Last week the story of 7-year-old Tiana Parker sparked a national outrage. Tiana was sent home from Deborah Brown Community School because her dreadlocks didn’t fit the dress code, which stated that “hairstyles such as dreadlocks, afros, mohawks, and other faddish styles are unacceptable.”
The negative publicity — including a petition that received more than 20,000 signatures — was apparently enough for the Tulsa, Okla., charter school to reverse its hair policy. According to News on 6, the school has rewritten its policy to be more inclusive of different hairstyles.
The board voted Monday night to change the policy as it pertains to hairstyles, saying [it’s] a personal hygiene issue, instead of specifying what styles are allowed.
The policy now reads:
“Each student and the parents/guardians of the student are responsible for the personal hygiene of the student. The Administration reserves the right to contact the parents/guardians regarding any personal hygiene issues that it believes causes a risk to the health, safety and welfare of the student, his or her classmates, and faculty or staff or detracts from the educational environment.”
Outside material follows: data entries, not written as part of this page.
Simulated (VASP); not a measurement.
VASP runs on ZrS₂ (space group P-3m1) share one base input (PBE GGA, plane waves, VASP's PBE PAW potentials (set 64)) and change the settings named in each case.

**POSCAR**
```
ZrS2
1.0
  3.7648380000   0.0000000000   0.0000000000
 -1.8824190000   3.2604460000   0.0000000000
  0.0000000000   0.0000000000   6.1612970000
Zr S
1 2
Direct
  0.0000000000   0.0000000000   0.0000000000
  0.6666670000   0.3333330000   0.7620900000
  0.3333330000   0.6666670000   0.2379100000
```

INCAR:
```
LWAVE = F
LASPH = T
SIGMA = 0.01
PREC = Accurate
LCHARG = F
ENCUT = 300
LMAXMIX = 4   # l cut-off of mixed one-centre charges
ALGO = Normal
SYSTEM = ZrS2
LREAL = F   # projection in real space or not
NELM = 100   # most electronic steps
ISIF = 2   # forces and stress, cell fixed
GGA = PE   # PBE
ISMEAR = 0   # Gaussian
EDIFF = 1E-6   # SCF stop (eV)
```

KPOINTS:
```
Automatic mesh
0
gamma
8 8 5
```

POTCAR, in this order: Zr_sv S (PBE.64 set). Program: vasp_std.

The petition’s organizer — Wagatwe Wanjuki of RH Reality Check, an online magazine that focuses on sexual and reproductive health and justice issues — said in a statement, “This is a huge victory for equal access to education for young students of color.”
Meanwhile, Tiana’s family, who transferred their daughter to a different school, told News on 6 that they have no plans to send her back to the school, even with the new policy in place.